That is significantly lower than the 5,778 K (9,940F) of the sun and about a third of Venus’ 900 degrees Fahrenheit surface.

The brown dwarf was accidentally discovered via the Wide-field Infrared Survey Explorer (NEOWISE) by citizen scientist Dan Caselden, who was using an online program he built to find these objects in data gathered by the telescope.

They are between 13 and 80 times more massive than Jupiter but they’re not large enough to fuse elements like hydrogen into helium the way a star does.

While brown dwarfs sometimes defy characterisation, astronomers have a good grasp on their general characteristics, or they did until ‘The Accident’.  

As brown dwarfs age, they cool off, and their brightness in different wavelengths of light changes, similar to the way heated metals go from white to red as they cool. 

The Accident confused scientists because it was faint in some key wavelengths, suggesting it was very cold, but bright in others, indicating a higher temperature.

‘This object defied all our expectations,’ said Davy Kirkpatrick, an astrophysicist at IPAC at Caltech in Pasadena, California. 

He said the 10-13 billion year age of The Accident means it would have formed when our galaxy was much younger and had a different chemical makeup. 

‘If that’s the case, there are likely many more of these ancient brown dwarfs lurking in our galactic neighbourhood,’ the researcher explained.

To find out why it had contradictory properties – some suggesting it was cold, others warmer – astronomers turned to the Keck Observatory in Hawaii. 

They used the telescope to observe the object in a wider range of wavelengths of light, particularly infrared, but it was so faint it couldn’t be detected at all.

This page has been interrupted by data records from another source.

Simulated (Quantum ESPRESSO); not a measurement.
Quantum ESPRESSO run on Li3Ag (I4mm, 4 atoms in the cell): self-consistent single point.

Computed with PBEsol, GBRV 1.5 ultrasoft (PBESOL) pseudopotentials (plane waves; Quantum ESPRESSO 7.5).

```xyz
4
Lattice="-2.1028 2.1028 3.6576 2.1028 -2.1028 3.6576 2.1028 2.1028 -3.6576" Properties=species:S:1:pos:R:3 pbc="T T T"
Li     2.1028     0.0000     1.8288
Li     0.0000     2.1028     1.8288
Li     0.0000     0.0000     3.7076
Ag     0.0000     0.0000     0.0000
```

This confirmed the suggestion it was very cold, meaning that it was also likely old.  

They next set out to determine if the dimness resulted from The Accident being farther than expected from Earth. But that wasn’t the case, according to precise distance measurements by NASA’s Hubble and Spitzer Space Telescopes. 

Having determined the object’s distance – about 50 light-years from Earth – the team realised that it is moving fast – about half a million miles per hour. 

That’s much faster than all other brown dwarfs known to be at this distance from Earth, which means it has probably been careening around the galaxy for a long time, encountering massive objects that accelerate it with their gravity.

Known it was extremely old meant the unusual wavelength properties made more sense, according to the NASA-backed team. 

This mosaic shows the entire sky imaged by the Wide-field Infrared Survey Explorer (WISE). Within the data that made up this image was evidence of ‘The Accident’ brown dwarf

A brown dwarf is a mysterious object that sits somewhere between a gas giant planet and a small star, but without the size to fuse hydrogen like a star would

NASA NEOWISE: INFRARED TELESCOPE LAUNCHED TO SPOT COMETS

NASA’s WISE (Wide-field Infrared Survey Explorer) spacecraft was an infrared-wavelength astronomical space telescope.

It was originally active from December 2009 to February 2011 and later extended with a new name. 

In September 2013 the spacecraft was assigned a new mission and renamed as NEOWISE and is still operating.

It was re-activated to help search for comets and asteroids near Earth.  

As of March 2021, the mission has made 1,130,000 confirmed infrared observations of approximately 39,100 objects throughout the solar system since its restart in 2013. 

Mission data is shared freely by the IPAC/Caltech-led archive and the data has contributed to over 1,600 peer-reviewed studies.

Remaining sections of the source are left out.